The New Digital Asset in Divorce Court
When couples form, they accumulate shared assets: homes, cars, investment accounts, businesses. Increasingly, they also accumulate something the legal system has been slow to address: social media followings, creator accounts, and the revenue streams attached to them. For a creator with a substantial TikTok audience, a monetized YouTube channel, or an Instagram presence tied to brand deals worth six figures annually, that digital property is as real—and potentially as valuable—as anything in the joint bank account.
Divorce law, however, was not designed with creators in mind. Questions about who owns a jointly managed account, how to value an audience built over years of shared content, and what rights each partner retains after separation have been landing in family courts without clear legal precedent or standardized frameworks. The result is expensive litigation, destroyed creative careers, and outcomes that serve neither party well.

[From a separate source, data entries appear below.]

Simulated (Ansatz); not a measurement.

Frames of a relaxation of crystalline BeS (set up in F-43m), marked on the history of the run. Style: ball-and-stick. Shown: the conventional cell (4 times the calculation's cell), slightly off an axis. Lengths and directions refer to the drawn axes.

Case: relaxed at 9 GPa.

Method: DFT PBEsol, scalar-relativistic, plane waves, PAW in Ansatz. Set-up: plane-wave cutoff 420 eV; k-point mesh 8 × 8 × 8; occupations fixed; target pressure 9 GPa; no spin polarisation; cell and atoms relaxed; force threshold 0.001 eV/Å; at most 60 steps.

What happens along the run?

At a panel at SXSW 2026, a group of attorneys specializing in creator economy issues and digital asset valuation made a practical argument: creators in relationships need to address these questions before they become contentious, and the vehicle for doing so is the prenuptial agreement.
What Makes a Creator Account a Legal Asset
The first challenge in creator prenuptial planning is establishing that social media accounts are, in fact, legal assets subject to property division. This question is actually contested in courts that are accustomed to thinking about intellectual property in more traditional terms.
Creator accounts combine several legally distinct elements: the account itself (controlled by platform terms of service, which explicitly prohibit transfer in most cases), the content uploaded to the account (subject to copyright owned by the creator), the audience or following (which has no direct legal analog in traditional property law), and the revenue streams generated by that audience (brand deals, platform monetization, merchandise—all of which may flow through a legal entity owned by one or both partners).
Untangling these elements requires legal work that is most practically done at the start of a relationship rather than in the adversarial context of a divorce proceeding. A prenuptial agreement that clearly defines which elements of a creator enterprise are separate property, establishes a methodology for valuing the enterprise if division becomes necessary, and addresses the treatment of content created collaboratively by partners can eliminate much of the uncertainty that makes creator divorces particularly destructive.
The Collaborative Content Problem
Many couples who are both active in the creator economy—or where one partner significantly contributes to the other's content—have a specific problem: years of content that would not exist without both partners' labor, ideas, or appearance. Food creators who built their brand around cooking together, travel influencers whose feed documents a shared life, gaming couples whose persona is their dynamic—these creators face complex attribution questions when the relationship ends.
The panel speakers noted that the solution is not necessarily to formalize co-ownership of everything, which creates its own complications if the couple separates. Instead, they recommended agreements that acknowledge the collaborative contribution, establish buyout mechanisms, and create clear rights to archive content featuring both partners. The alternative—each partner claiming ownership of all shared content while simultaneously demanding the other's content be removed—is expensive and often results in neither party being able to use their own history.
Platform Terms and Practical Limits
A critical complication is that most major platforms explicitly prohibit account transfer or sale. TikTok, Instagram, and YouTube's terms of service state that accounts are personal and non-transferable. A divorce court could order account transfer as part of a property division, but the platform would not honor that order.
The practical implication is that creator prenuptials cannot solve the problem through ownership transfer but must instead address the revenue and content associated with the account. A well-structured agreement might specify that a creator retains their account while compensating their partner for their contributions to the account's growth, use methodologies for valuing that contribution, and establish licensing rights for content featuring both parties.
The Creator Economy as Legal Frontier
The SXSW discussion reflects a broader maturation of the creator economy's legal infrastructure. Five years ago, most creators operated without formal business structures, contracts, or legal counsel. That era is ending. The scale of creator businesses—and the increasing formalization of brand deal contracts, platform partnership agreements, and revenue structures—is attracting legal expertise that is gradually building the frameworks the industry needs. Prenuptial agreements are one element of that infrastructure. Others include properly structured LLCs that contain creator businesses, clear intellectual property assignments that establish who owns what before a dispute arises, and partnership agreements for co-creators who face similar attribution and ownership questions. The creator economy is, in the legal sense, growing up.